Colorado State Pressures Cake Artist Jack Phillips Again
After cake artist Jack Phillips gained a Supreme Court victory earlier this year, succeeding in the fight for his right to bake cakes based on his religious beliefs—and to not celebrate a same-sex marriage message—he is now under fire again. Attorneys representing the baker and his cake shop filed a new federal lawsuit late Tuesday against Colorado officials newly pressuring him to bake a cake celebrating the gender transition of a person from male to female.
On June 26, 2017, the same day that the Supreme Court agreed to take up Masterpiece Cakeshop v. Colorado Civil Rights Commission, an attorney asked Phillips to create a cake designed pink on the inside and blue on the outside, which the attorney said was to celebrate a gender transition from male to female.
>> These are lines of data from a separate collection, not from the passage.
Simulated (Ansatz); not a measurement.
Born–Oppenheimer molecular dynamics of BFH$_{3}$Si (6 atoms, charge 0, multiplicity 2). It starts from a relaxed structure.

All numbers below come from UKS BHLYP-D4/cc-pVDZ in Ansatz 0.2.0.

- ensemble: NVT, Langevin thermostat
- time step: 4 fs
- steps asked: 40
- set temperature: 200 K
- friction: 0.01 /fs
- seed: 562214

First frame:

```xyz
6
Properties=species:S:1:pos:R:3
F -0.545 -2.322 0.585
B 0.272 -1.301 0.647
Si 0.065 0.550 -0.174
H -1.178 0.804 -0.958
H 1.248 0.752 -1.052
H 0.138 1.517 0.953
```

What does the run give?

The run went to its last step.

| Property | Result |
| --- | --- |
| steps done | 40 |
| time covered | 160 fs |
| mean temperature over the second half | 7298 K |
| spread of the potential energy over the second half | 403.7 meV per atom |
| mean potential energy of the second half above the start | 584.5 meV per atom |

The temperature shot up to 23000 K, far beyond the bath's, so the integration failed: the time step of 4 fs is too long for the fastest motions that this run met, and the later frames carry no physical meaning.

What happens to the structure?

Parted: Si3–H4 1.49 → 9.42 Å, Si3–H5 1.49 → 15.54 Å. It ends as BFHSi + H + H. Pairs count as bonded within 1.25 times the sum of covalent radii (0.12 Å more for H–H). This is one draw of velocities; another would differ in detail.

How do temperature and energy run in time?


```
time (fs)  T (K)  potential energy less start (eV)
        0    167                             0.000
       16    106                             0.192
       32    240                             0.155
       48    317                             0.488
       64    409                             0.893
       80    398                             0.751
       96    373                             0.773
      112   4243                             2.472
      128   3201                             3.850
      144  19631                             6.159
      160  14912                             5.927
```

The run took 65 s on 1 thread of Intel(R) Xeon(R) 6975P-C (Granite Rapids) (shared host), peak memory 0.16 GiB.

Phillips declined the request because the custom cake would have expressed messages about sex and gender identity that conflict with his religious beliefs. Less than a month after the Supreme Court ruled for Phillips in his first case, Colorado state surprised him by finding probable cause to believe that Colorado law requires him to create the requested gender-transition cake.
Alliance Defending Freedom attorneys representing Phillips maintain in a recent press statement that, "although the U.S. Supreme Court ruled in June that Colorado cannot treat cake artist Jack Phillips differently than others, state officials have continued to do just that in response to a more recent complaint filed against him."